This is one of the posts I wrote for the Core Languages blog last semester, as part of a course at Central Saint Martens that introduced graphic design students to the digital design mindset.

What is unique about digital design as a medium? How can we approach design for screens in a way that is natively digital, rather than an appropriation of print design?

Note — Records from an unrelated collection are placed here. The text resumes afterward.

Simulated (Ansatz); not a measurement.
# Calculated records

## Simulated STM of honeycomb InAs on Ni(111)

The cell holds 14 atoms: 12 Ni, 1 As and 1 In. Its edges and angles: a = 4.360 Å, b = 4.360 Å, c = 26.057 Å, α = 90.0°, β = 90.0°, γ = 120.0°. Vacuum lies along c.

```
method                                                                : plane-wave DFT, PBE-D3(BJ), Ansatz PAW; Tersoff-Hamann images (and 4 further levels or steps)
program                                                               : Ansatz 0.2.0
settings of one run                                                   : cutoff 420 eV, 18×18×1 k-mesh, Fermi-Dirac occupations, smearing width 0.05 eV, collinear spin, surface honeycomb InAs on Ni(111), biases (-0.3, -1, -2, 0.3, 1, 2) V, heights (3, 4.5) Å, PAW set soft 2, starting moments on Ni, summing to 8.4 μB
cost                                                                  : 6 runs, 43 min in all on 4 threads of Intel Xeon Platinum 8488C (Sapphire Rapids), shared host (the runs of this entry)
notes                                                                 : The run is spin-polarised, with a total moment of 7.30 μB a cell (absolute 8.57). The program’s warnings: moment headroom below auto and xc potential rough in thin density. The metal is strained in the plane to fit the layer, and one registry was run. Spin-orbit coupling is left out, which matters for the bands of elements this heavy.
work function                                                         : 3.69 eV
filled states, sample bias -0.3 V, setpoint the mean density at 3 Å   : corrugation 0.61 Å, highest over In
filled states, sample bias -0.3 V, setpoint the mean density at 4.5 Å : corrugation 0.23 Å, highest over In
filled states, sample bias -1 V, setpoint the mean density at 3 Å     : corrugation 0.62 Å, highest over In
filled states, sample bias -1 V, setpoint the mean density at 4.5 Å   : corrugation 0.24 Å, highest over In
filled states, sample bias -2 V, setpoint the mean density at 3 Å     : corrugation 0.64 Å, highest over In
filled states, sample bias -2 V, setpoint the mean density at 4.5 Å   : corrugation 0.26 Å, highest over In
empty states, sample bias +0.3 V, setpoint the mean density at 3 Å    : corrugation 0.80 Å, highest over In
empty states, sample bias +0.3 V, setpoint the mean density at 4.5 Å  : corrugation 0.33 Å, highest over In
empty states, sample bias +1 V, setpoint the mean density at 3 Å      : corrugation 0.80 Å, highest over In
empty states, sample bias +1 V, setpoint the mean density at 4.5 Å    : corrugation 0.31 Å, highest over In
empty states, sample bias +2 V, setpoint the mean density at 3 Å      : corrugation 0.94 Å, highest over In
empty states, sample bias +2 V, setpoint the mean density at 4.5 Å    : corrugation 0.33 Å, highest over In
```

In this essay, Cory Arcangel suggests that the term “web performance” is more appropriate for describing the digital medium than “web page”:

The term that really drives me up the wall, though, is web page. Page connotes something stable, unchanging, and definite. A book page exists. A book page is. A web page, on the other hand, is a vastly more complicated structure. It is a set of instructions blasted from a server farm across the globe through fiber-optic cables, then interpreted by a computer’s hypertext transfer protocol browser and displayed by a light-emitting-diode screen. All this, by the way, is happening in real time—reconstituted at each millisecond through a unique and contingent tangle of systems—and is supported by the constant churn of the power grid, itself (incredibly) still commonly powered by burning coal. So instead of web page, I’d prefer the term web performance, which would remind us that this information is both immediate and ephemeral. In a sense, it is thousands of coal-powered virtual Rube Goldberg machines — lined up from end to end — that power our Facebook Paper apps on our iPhones.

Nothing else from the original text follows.